If you are practising on this site, the score panel shows both Gross and Net after every attempt. The number that matters is Net. If Net climbs while Gross stays flat, your accuracy is improving — keep going. If Gross climbs but Net stays flat, you are getting faster and sloppier in equal measure , slow down and rebuild accuracy.

4-week prep plan for CRPF HCM typing

This plan assumes you are sitting at 25–32 Net WPM today and need to reach a stable 40+ Net WPM (the comfort zone, well above the 35 cutoff) before the skill test. If you are below 20 WPM, add a foundation week of touch-typing drills before starting Week 1.

Week 1 : Accuracy floor. Five 10-minute sessions at slow, deliberate pace. Goal: 97% accuracy on every session. Ignore speed. Use the CHSL English passages on this site. Track Net WPM and error count after every session in a simple notebook , the act of writing down errors makes them stick less.

Week 2 : Stamina. Same passages, full 10-minute duration without breaks. Drop accuracy target to 95%. Goal: stable typing rhythm for the full 10 minutes. Many aspirants type beautifully for the first 3 minutes then collapse. The exam is a marathon, not a sprint.

Week 3 : Speed under load. Push for 38–42 Gross WPM while holding 94–95% accuracy. Two sessions a day, morning and evening. Use distinct passages each time , repeating the same passage masks weaknesses.

Week 4 : Exam simulation. Three full mocks per day, scheduled at whatever clock-hour your CAPF cycle has assigned for the skill test. Between mocks, stand up, leave the room briefly, come back and start typing without a settling pause. The exam will follow the PET, and your body will be coming off physical exertion straight into the keyboard. Train for that cold-start. Hit 40+ Net WPM on at least eight of the twelve practice runs in the week.

Set the test on this site to backspace disabled for the final two days. Centre conditions sometimes lock backspace mid-cycle without warning. Practising without it is the only way to handle that surprise.

Five mistakes that fail CRPF HCM candidates at the centre

1. Practising on a comfort keyboard, sitting for the exam on a stiff one. Centre keyboards are often heavy-action membrane keyboards with shallow travel. If you train on a soft laptop chiclet keyboard at home, your finger calibration is wrong on day one. Borrow a standard desktop keyboard for at least the final two weeks.

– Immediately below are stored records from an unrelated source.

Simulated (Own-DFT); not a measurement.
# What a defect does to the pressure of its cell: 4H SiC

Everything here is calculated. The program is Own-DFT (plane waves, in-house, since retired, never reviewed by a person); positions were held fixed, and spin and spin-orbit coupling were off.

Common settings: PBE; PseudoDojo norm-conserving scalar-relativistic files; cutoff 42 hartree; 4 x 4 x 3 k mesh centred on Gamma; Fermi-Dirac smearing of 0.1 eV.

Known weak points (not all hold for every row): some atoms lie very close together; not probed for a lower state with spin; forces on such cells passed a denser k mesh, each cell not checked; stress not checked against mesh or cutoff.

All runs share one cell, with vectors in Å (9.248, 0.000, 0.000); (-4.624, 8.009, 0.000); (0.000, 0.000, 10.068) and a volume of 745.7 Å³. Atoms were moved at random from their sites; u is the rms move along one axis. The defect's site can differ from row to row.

2. Looking up after every mistake. Glancing back at the passage to find your place burns 2–4 seconds per glance. Across a 10-minute test that is 20–40 lost characters — six full words. Train to keep eyes on the source text, fingers on the keys. Trust the rhythm.

3. Hitting space after every comma but not after every period. Indian English typing creates this inconsistency surprisingly often. The scoring engine treats missing-space-after-period as an error on the next word. Watch for it.

4. Switching language at the last minute. An aspirant comfortable in English Hindi-medium-stream often switches to Hindi typing two weeks before the exam thinking the cutoff is lower (30 WPM vs 35 WPM). The Mangal layout has a steeper learning curve than QWERTY English. Two weeks is not enough. Decide your medium 8 weeks out, minimum.

5. Ignoring punctuation drills. CRPF passages use full stops, commas, semi-colons, apostrophes, and occasional quotation marks. Each is a different reach. Untrained fingers slow down 0.4–0.6 seconds at each punctuation mark. Practice passages with heavy punctuation deliberately — the SSC CHSL and stenographer passages on this site include them.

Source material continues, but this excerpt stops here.